Bras in the Boardroom: 7 Biggest Office Wardrobe Mistakes

NEW YORK (TheStreet) -- Wearing unprofessional or overly revealing attire to work during the summer can ruin your professional brand. No matter how hot it gets, donning cooler clothes isn't worth jeopardizing your career. Our experts weigh in with seven of the biggest summer office wardrobe mistakes:

1. Wearing your sweats before you leave for vacation or the gym

If you're putting in a half-day or leaving for the beach after lunch, don't wear casual clothing to the office in anticipation of your next stop. Your boss and clients don't know what your plans are -- they just know you look unprofessional.

"Just go the extra mile and bring a change of clothes," says Brittney Levine, style and trend expert. "It doesn't make sense to spend a few hours at the office not polished, not looking your best, just because you have another engagement later in the day."
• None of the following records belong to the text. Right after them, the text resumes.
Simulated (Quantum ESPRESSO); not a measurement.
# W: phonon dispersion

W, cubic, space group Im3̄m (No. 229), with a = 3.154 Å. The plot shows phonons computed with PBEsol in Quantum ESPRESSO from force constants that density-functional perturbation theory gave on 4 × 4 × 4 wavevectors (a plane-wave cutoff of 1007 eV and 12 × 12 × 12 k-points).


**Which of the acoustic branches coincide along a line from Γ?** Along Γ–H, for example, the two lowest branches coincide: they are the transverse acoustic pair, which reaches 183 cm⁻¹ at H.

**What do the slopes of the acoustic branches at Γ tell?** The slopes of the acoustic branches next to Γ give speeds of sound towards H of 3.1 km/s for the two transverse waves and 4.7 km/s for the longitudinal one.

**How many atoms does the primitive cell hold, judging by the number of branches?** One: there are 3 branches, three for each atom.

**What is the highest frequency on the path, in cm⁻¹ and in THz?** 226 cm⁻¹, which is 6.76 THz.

The same goes for people who are running to and from the gym, Levine says. Spending an hour or two at the office in your gym clothes is never something you want to do.

"Plan ahead and bring a change of clothes. Don't wear your sneakers all day, don't wear your flip-flops all day. The office is the office, not a gym."

2. Wearing graphic T-shirts that make too much of a statement

"You want to be in style, but you don't want to be sitting in the conference room wearing a T-shirt that says, 'Don't worry, Beyonce,'" Levine says.

Graphic T-shirts may be a bigger hazard for men, as many sports shirts and concert T-shirts men wear are far too loud, controversial or "aggressive" for the office, she says. Unfortunately, they just make you come across like you're "trying too hard" to be fun-loving or funny.

"Please do not show up in a shirt that talks about drinking or aggressively beating another sports team," she says. "Even if it's casual Friday, you can't show up to work in a shirt with foul language or anything that would make your colleagues do a double-take."

Also see: How You're Ruining Your Reputation at Work

With that said, if your office encourages team spirit on a particular day, don't be afraid to show your colors, says Stephanie Menchaca, manager of HR services for Insperity.

"Clothing with slogans, messages or sports logos is generally frowned upon, but one exception is a day specifically designed for employees to show their spirit for a certain sports team or cause," she says.

3. Wearing weekend clothing to the office

So many professionals look at their summer wardrobe and think, "I could get away with wearing this on a Thursday or Friday," Levine says.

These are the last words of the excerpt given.